New Zealand conductor Rachael Young on her musical career to date, and her belief that classical music should transcend gender boundaries.
My path to conducting had rather curious beginnings that are perhaps not so obvious. My grandmother’s love of dance meant both my sister and I began learning ballet at the age of five. She had won prizes for her dancing and was very keen for us to carry on her legacy. It was no hardship for me as I loved every minute.
We mostly danced to music that had its origins in European cultures; those sounds would evoke images or scenes, moods or characters, and we young dancers would learn how to project these through gestures and from our being. I realise now that these were my very first lessons in conducting.
But by then, at school, I had also begun learning the cello. Besides solo studies, I joined an orchestra and was immediately swept up with the sound of this wonderful instrument. I loved the inherent colours and drama. Then, as I progressed and started to play more demanding works, I fell completely in love with orchestral repertoire.

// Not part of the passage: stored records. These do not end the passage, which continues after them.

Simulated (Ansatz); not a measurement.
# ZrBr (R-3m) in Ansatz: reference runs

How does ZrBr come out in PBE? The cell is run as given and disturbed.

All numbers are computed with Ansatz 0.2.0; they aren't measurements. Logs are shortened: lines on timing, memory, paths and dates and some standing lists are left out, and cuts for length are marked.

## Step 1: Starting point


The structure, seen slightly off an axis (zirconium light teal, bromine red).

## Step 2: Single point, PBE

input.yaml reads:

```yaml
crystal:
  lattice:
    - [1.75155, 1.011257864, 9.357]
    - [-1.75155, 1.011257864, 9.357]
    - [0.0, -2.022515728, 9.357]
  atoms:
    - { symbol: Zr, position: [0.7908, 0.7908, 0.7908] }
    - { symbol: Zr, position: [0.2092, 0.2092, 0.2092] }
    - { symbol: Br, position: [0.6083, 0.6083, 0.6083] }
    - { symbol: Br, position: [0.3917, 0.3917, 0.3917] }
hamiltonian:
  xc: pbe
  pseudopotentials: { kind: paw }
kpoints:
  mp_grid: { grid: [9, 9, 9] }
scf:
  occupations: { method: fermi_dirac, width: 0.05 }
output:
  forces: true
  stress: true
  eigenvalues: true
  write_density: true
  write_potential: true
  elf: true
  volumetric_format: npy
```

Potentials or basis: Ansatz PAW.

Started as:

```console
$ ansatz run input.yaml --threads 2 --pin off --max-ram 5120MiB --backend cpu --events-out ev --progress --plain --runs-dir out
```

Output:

The art of performing held an unending fascination for me. I was eager to delve further into the complex mysteries of what makes a concert moving and memorable for an audience. I realised it was not an exact science at all, but an endless quest for perfection. For me, Russian performers displayed an admirable and humbling level of technical finesse and mastery, but also brought drama, excitement and haunting poetic depths to their concerts. I felt the same about Russian conductors; they displayed a consummate and commanding technique that was filled with expressiveness, poetry and an insightful psychological charge.
As well as Russian conductors, I admired conductors like Furtwängler, Karajan and Carlos Kleiber. Furtwängler brought out unsurpassed singing, melodic lines in the music as well as a profound philosophical depth. I will always remember the first recording I heard of him conducting Beethoven’s 7th Symphony with such a wonderful string sound: singing, rich and deep. Kleiber’s unequalled eloquence, charm, elegance and psychological characterisation also had a profound influence on me.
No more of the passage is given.